Spring is my favorite time of year here in Washington, DC.  The weather begins to warm (bringing pleasant memories of spring and summer months long passed), plants and flowers return (especially the cherry blossoms), the grill is awakened from its winter hibernation, baseball begins, and Warren Buffet’s annual letter to Berkshire Hathaway shareholders arrives in the mail.  Although this month’s commentary will not be a tribute to the “Oracle of Omaha,” and regardless of your affinity for Warren in general, his common-sense approach to investing provides learning opportunities for us all.

If you have read enough of his annual letters in the past, you know that Warren tends to repeat several important investing concepts (we all do tend to repeat things as we get older), from “keeping it simple,” to not following the herd, to his limited belief in forecasting (see our Q4 2016 commentary for our views on that topic), and perhaps most importantly, to having appropriate long-term holding periods and a great deal of patience. Some of my favorite quotes from Warren:

“Successful investing takes time, discipline and patience.  No matter how great the talent or effort, some things just take time.”

“Calling someone who trades actively in the market an investor is like calling someone who repeatedly engages in one-night stands a romantic.”

“What we learn from history is that people do not learn from history.”
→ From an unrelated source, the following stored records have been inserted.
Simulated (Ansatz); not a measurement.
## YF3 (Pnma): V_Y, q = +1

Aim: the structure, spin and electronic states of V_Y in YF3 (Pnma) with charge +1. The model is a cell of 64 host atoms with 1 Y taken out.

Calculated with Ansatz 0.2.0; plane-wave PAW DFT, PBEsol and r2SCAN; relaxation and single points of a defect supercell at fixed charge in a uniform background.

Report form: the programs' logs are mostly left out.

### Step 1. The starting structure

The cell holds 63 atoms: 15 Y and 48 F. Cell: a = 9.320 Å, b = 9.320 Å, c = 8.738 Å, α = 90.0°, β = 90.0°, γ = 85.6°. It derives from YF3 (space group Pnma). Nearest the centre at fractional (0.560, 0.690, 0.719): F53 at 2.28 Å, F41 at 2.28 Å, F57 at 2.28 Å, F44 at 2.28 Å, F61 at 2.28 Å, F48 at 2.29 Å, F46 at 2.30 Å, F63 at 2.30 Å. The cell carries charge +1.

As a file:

In today’s environment of Twitter, CNBC and other round-the-clock news/entertainment sources, the pace and complexity of investing has grown substantially.  When those around you are picking the latest and greatest investments, churning portfolios in trying to predict where markets, or interest rates, or corporate earnings are headed next, human nature makes it difficult to stay disciplined.  Even many professional investors will make unnecessary portfolio changes to justify their fees, follow the crowd, prove their intelligence or just show that they are doing something with client money.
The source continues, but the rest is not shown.